The Hidden Phase of Change No One Teaches You How to Be In
Most change models focus on two points: the ending and the new beginning.
What they rarely teach is how to exist in the middle.
The middle phase — the in-between — is where certainty dissolves, motivation fluctuates, and identity feels temporarily unavailable. It’s also the phase people are most likely to pathologise or rush through.
Yet being in this phase is not a mistake. It’s part of the process.
Why the In-Between Feels So Uncomfortable
In transitional periods, the nervous system is asked to operate without clear feedback loops. The old ways of being no longer apply, and the new ones aren’t available yet or at least haven’t stabilised.
This often shows up as:
a loss of drive or urgency
doubt about previously solid decisions
discomfort being seen without a defined role
pressure to “figure it out”
The temptation is to override the discomfort with action.
But premature action during transition often creates more instability, not less.
Human Design and Transitional Timing
One of the least discussed aspects of Human Design is its relationship to timing.
We each move through change differently. Some people require pause before clarity emerges. Others require external cues or relational resonance. When people try to force movement that their system isn’t ready for, they often experience frustration, burnout, or regret.
Understanding this doesn’t make transition comfortable, but it makes it inhabitable.
It allows you to recognise when waiting is not avoidance, but intelligence.
You’re Not Falling Apart, You’re Reorganising
This phase often feels unproductive because it doesn’t produce visible outcomes. But internally, significant reorganisation is occurring.
Values are being recalibrated.
Motivation is being stripped back to what is real.
Identity is being loosened from roles that no longer fit.
This is not a phase where we need to optimise. It is a phase we must respect.
The Role of a Guide in Transition
Most people don’t need advice during this phase. They need containment. They need someone who understands the terrain and doesn’t rush them toward false clarity.
That is the work I do with clients in transition: helping them recognise what is actually happening, so they can stop fighting it.

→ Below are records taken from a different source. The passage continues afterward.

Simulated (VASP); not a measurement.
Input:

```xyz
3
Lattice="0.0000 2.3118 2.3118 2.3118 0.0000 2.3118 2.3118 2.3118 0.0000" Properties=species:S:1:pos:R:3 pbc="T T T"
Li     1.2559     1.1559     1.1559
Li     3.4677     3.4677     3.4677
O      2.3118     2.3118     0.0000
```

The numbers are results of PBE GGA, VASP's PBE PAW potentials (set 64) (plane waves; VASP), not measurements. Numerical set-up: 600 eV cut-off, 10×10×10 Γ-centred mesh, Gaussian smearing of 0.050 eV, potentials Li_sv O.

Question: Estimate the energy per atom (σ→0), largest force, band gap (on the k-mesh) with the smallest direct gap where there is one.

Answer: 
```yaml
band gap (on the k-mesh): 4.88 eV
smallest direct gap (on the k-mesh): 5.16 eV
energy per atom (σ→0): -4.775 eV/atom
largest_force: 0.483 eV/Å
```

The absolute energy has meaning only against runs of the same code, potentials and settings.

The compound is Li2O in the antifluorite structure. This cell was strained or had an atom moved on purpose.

Change doesn’t require urgency.
It requires honesty, timing, and trust.
Change has a middle and most people are never taught how to inhabit it.
Human Design can be useful here, not as a typing system, but as a way to understand how your system processes endings, pauses, and beginnings.
When you understand your design in the context of transition, you stop forcing yourself forward before something has actually settled.